Saturday, April 5, 2014

13th Floor Elevators: Headstone - The Contact Sessions

The 13th Floor Elevators - "Headstone: The Contact Sessions" (1966/2010) - Contact Records

Hello Friends,

Tonite we're listening to the first LP in our recently acquired Music of the Sphere's box set.

Recorded in early 1966 by legendary psychedelic producer Walt Andrus, Headstone was supposed to be the Elevators' first LP (it was to be released on Gordon Bynum's Contact Records), but for reasons too convoluted to go into here, the finished product never saw the light of day! Luckily for us, The Elevators "lost" first album wasn't really lost all and they would eventually be signed to Houston's International Artists record label and get a proper debut with The Psychedelic Sounds of the 13th Floor Elevators.

Headstone (recorded in mono) sounds raw and raucous. Loud and electric.  A mix of original and cover tunes. Perfect in all its imperfection.  

Its a proper-sounding album and not just a collection of demos and outtakes.

It should also be noted that by early 1966, most of the members of the band were subsisting on a steady diet of marijuana, various pills and LSD.      



The opening track-- what would become the band's signature song-- "You're Gonna Miss Me", sets the stage not only for the rest of the album, but for the rest of the band's too-short career. 

At first, "You're Gonna Miss Me" sounds like pretty much any other post-British Invasion garage rock song, thunderous power chords (played by guitarist Stacy Sutherland) lead to a chaos-fueled drum beat that sounds as if both the drummer (John Ike Walton) and the drumset are tumbling down a flight of stairs while never quite losing the beat.  And what's that sound weaving between the beats like a swarm of stoned bees?  Why its an amplified jug being played (er, rather, being vocalized) by Elevators' founding member, Tommy Hall.  Within the first 20 seconds you can tell this band is going to be something more than just another Yardbirds-influenced blues band! 

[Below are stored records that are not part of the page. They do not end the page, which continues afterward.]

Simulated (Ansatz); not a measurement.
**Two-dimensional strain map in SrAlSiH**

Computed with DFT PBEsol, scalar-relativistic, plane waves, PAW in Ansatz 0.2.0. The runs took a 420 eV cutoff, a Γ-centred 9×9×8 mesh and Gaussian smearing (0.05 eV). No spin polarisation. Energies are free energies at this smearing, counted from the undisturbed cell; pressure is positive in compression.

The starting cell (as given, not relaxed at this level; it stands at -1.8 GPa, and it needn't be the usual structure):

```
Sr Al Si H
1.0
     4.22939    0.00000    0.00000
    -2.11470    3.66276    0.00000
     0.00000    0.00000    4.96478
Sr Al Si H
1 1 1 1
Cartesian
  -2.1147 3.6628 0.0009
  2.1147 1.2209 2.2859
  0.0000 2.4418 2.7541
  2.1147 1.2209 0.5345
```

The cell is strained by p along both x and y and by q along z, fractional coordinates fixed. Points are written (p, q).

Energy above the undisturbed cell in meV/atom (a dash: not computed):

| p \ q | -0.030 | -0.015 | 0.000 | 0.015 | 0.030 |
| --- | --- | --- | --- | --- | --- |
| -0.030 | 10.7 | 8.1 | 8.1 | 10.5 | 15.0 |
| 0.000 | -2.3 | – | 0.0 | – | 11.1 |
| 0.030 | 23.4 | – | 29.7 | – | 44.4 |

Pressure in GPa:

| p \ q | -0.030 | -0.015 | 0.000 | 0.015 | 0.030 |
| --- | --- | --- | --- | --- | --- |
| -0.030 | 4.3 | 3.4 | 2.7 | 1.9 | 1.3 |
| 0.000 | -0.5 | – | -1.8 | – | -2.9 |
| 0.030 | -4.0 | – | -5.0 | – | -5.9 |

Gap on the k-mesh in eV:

Then... there's the voice! Like a demonic freight train breaking through the gates of hell, the barbaric yawp of lead singer, Roky Erickson, pierces through the music sounding just as frightening and unhinged today as it must have to audiences back in 1966. Amazing! 

You're gonna wake up one morning as the sun greets the dawn,
You're gonna wake up one morning as the sun greets the dawn,
You're gonna look around in your mind, girl, you're gonna find that I'm gone...

"You're Gonna Miss Me" is followed up by another original written by Tommy Hall & Stacy Sutherland, "Tried to Hide".  Then there's a cover of the Solomon Burke blues tune, "Everybody Needs Somebody to Love".  Next up is the the aching ballad, "Take That Girl" written by fellow Austin bohemian and frequent Elevators' collaborator, Powell St. John.

"You Can't Hurt Me Anymore" is another Hall-Erickson composition.  Side One closes with a nod to another fellow Texan, Buddy Holly, with the Elevators covering "I'm Gonna Love You Too" which sounds a little like what Holly himself might have sounded like if he would have made it to 1966-- stoned, world-weary and jaded, and with an electric jug frantically going at it in the background.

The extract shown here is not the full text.